Since Gov. Chris Sununu's recent declaration of all non-essential businesses needing to close, those considered essential still keep doors open to offer food for pickup or delivery, services like landscaping and floral still operate, and some are morphing original ways of doing things into additional essential support for the community.
Downtown Derry distillery Doire is currently utilizing alcohol supplies to make hand sanitizer. The Tupelo Music Hall, shutting down performance operations for the time being, is working on serving up food and supplies for those in need.
Bud Evans, a longtime downtown business owner keeps his downtown Derry Feed and Supply open, offering pet and livestock needs, garden materials and much more.
With what's happening currently, Evans said he is one of the lucky ones.
"We are blessed," Evans said, "and fortunate to be able to stay open."
Evans said customers are very supportive, but are a little on edge, coming in with masks and safely keeping their distance.
The store does a lot of pickup and curbside delivery for various materials. Evans also stressed keeping the store as clean as possible is a must.
"Whatever it takes," Evans said. "We are trying to do what we can."
He added the store's springtime chick selection is very popular. About 100 more fluffy birds were expected this week.
"There's a big interest in chicks," he said, "and a lot of interest in gardening."
Eddie Leon of La Carreta restaurants said his Derry location remains closed due to some water issues, but other locations, including Londonderry, are offering pickup for customers.
"We've had a decent amount of takeout," he said. "We can't complain."
Leon added he has been able to retain about 20 employees to help keep the food business afloat.
Add in some community support and Leon is also reaching out to help others.
Recently, Leon and his restaurant, along with sponsor support, provided meals to senior citizens at the Londonderry Senior Center as well as providing food to other organizations like the Londonderry Lions Club, Boys and Girls Club of Greater Derry, the YMCA in Londonderry and the Derry Veterans Assistance Fund.
Londonderry's Senior Affairs Director Catherine Blash said it was a generous offer by Leon, as he also works hard with his own business while thinking of others.
Blash said seniors appreciated the help during these challenging times. She said the center is working hard to maintain connections safely and remotely.
"So far, everybody we speak with, they are doing well," she said. "We are trying to keep everybody together."
Derry Town Councilor Neil Wetherbee has lived in the community 19 years and said he is encouraged by how local businesses are reaching out to not only residents, but to each other.
He credited businesses like Studio Lab that hosted a St. Patrick's Day show featuring the band Dropkick Murphys and is now trying to refocus efforts to work with other groups and industries hoping to do events remotely.
Wetherbee also cited Leon, whose family suffered a home fire earlier this year but still reaches out to support communities by offering meals to those needing support.
"And Andy Day, (of Doire), also hurting business-wise, but sees a need for hand sanitizer and has an ability to fill that need and just jumps into action," Wetherbee said.
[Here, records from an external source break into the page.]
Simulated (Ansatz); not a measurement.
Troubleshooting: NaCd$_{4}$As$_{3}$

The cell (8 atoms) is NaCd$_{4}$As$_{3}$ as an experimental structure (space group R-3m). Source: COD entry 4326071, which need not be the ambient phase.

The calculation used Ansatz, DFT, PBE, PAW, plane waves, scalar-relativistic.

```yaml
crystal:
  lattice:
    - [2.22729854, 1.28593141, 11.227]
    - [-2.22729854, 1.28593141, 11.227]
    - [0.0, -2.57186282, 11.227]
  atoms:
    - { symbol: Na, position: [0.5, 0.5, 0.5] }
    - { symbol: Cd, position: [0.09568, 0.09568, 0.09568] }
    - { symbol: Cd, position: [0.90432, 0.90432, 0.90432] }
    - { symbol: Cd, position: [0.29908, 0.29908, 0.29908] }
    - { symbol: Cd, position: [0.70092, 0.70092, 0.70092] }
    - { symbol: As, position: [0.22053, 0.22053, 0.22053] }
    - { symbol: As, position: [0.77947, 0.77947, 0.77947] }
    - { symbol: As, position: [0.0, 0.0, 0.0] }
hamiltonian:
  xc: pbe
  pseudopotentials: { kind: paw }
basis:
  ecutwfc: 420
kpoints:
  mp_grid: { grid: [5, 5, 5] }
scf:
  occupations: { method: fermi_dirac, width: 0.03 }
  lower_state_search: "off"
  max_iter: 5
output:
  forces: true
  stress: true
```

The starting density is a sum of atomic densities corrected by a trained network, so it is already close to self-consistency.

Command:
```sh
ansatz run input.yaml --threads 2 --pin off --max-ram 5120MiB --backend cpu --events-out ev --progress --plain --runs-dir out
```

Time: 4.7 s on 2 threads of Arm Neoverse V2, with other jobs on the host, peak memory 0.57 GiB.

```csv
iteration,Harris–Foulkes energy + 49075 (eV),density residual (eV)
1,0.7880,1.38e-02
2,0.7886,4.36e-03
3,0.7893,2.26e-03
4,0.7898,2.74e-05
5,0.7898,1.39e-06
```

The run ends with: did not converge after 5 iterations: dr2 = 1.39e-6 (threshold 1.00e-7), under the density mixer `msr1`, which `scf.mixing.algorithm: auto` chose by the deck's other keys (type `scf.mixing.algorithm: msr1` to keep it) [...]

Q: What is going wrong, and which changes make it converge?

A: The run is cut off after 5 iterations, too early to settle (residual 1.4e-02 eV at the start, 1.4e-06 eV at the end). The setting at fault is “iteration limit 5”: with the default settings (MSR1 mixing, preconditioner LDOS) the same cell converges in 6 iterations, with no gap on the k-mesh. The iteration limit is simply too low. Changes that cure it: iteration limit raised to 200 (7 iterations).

With so many people practicing random acts of kindness during this troubling time, Wetherbee said he has faith that no matter how tough, the community will bounce back.
"There's no doubt we are in for a touch stretch, but we really just need to shift our paradigms and try the best we can to refocus on what's really important," he said. I think Derry is already making that shift and that's going to continue."